Washington Central Improvement Co. v. Newlands

The opinion of the court .was delivered by

Dunbar, J.

The respondent brought suit against the appellant on a contract for the purchase by him of certain lots and upon his notes given for the purchase price. Newlands, the appellant, admitted the making of the notes on the contract, and set up an affirmative defense alleging deceit and false representations. The essential allegations of the affirmative defense were as follows:

“ The note and contract hereinabove described were obtained of this defendant by plaintiff by grossly reckless, erroneous, willful and fraudulent representations on plaintiff's part, in this, that the time when defendant was induced to contract for the purchase of the lots above described and sign the note, plaintiff represented to him, with the intent so to induce him, that plaintiff and others were building and were causing to be built on lots within sixty feet of those which defendant was to buy, a substantial brick hotel, to cost not less than *213$9,000; that this hotel was to he finished forthwith; that complete contracts had been made for its erection, and that the work was already under way; that, relying upon these representations,-defendant entered into the contract and signed the note above described, but neither plaintiff nor others were building or causing to be built on lots within sixty feet of those purchased by defendant, or at all, a substantial brick hotel of any cost whatever, nor have they done so since, nor were there then nor have there since been any contracts complete or at all for the erection, nor was the work under way, nor has it since been begun or put under way, nor was any such structure, or any at all to be finished forthwith at that time or since, but the representations made by plaintiff and all plaintiff’s statements as above set forth were false, reckless and erroneous.”

Then follow allegations of loss by reason of the fact that these representations were untrue. A demurrer was interposed to this affirmative defense, which was sustained by the court. The appellant, relying upon his answer, refused to plead further. Judgment was entered, and the cause brought here on appeal.

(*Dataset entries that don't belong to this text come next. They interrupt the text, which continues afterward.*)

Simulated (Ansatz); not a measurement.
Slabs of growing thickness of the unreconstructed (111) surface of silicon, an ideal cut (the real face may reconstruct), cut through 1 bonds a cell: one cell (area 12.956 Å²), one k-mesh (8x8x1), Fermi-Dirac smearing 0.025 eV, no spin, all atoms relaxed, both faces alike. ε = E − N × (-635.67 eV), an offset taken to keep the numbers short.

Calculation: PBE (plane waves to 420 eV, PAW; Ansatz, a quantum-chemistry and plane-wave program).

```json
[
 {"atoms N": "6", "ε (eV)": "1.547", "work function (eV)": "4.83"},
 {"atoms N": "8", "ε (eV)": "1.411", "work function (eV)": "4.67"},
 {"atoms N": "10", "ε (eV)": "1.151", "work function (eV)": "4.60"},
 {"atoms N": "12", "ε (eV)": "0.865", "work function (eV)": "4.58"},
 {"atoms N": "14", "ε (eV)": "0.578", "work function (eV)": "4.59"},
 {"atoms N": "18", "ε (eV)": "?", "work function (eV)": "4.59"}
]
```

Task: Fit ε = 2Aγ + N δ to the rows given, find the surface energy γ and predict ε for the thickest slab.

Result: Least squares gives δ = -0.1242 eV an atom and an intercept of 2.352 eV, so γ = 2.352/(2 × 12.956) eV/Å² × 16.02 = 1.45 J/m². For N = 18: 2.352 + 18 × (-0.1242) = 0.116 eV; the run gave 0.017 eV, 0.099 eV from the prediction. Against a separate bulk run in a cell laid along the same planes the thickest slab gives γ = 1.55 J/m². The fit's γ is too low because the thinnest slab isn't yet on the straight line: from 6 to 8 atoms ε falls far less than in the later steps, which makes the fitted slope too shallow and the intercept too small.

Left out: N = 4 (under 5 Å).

We think there was no error committed by the court in sustaining the demurrer to the answer in this case. The allegations of misrepresentations go beyond the land or the amount or character of the land sold, and relate to improvements which, it is alleged, were to have been made on some adjacent lands. The allegations of the answer, so far as fraud is concerned, are not strengthened by the expression by grossly reckless, erroneous, willful and fraudulent representations,” etc. These are mere conclusions, and the fraud must be shown by specific acts which, as a matter of law, would constitute fraud.

Conceding that these representations were false, and conceding that the purchaser relied upon them, there is not yet enough shown, it seems to us, in this answer *214to give the defendant relief. There is no fiduciary relation between the seller and the buyer alleged. It is not alleged that the buyer was in such a position that he was unable to make an investigation concerning the truth or falsity of these alleged representations.

So far as the allegations of the answer are concerned, there is nothing to show that the land was not at hand when this contract was made, and that it could not, by the use'of ordinary prudence, have been investigated by the purchaser; and in cases of this kind, it seems to us that parties must exercise ordinary business sense, and the faculties which are given to them for the purpose of transacting business; and that they cannot call upon the law to stand in loco parentis to them in the ordinary transactions of business and their ordinary dealings with their fellow men.

One of the allegations of this answer is that plaintiff represented to defendant that this building was already in process of erection; that the work was already under way. The ascertainment of this fact was easy, and there is no circumstance alleged to show that there was any scheme worked upon this purchaser to prevent him from making this examination, or anything of that kind. The other fact alleged to have been represented, that a contract had been let for the completion of this hotel, was also easily ascertainable.

If people having eyes refuse to open them and look, and having understanding refuse to exercise it, they must not complain, when they accept and act upon the representations of other people, if their venture does not prove successful. Written contracts would become too unstable if courts were to annul them on representations of this kind.

We think the proper and sensible rule was laid down by the United States supreme court in Slaughter’s *215Adm’r v. Gerson, 13 Wall. 379, where it was held that the misrepresentation which would vitiate a contract of sale and prevent a court of equity from aiding its enforcement, must relate to a material matter constituting an inducement to the contract, and respecting which the complaining party did not possess at hand the means of knowledge. It was there held that it was not sufficient that it was a misrepresentation upon which he relied to his injury, hut that he must have some excuse other than negligence for relying upon it; that where the means of information are at hand and equally open to both parties and no concealment is made or attempted, the misrepresentation furnishes no ground for a court of equity to refuse to enforce the contract of the parties; that the neglect of the purchaser to avail himself in all such cases of the means of information, whether attributable to his indolence or credulity, takes from him all just claim for relief.

Under the rule there established, and which we are inclined to follow, the demurrer to the answer in this case was rightfully sustained.

The judgment will therefore be affirmed.

Hoyt, 0. J., and Scott, Anders and Gordon, JJ., concur.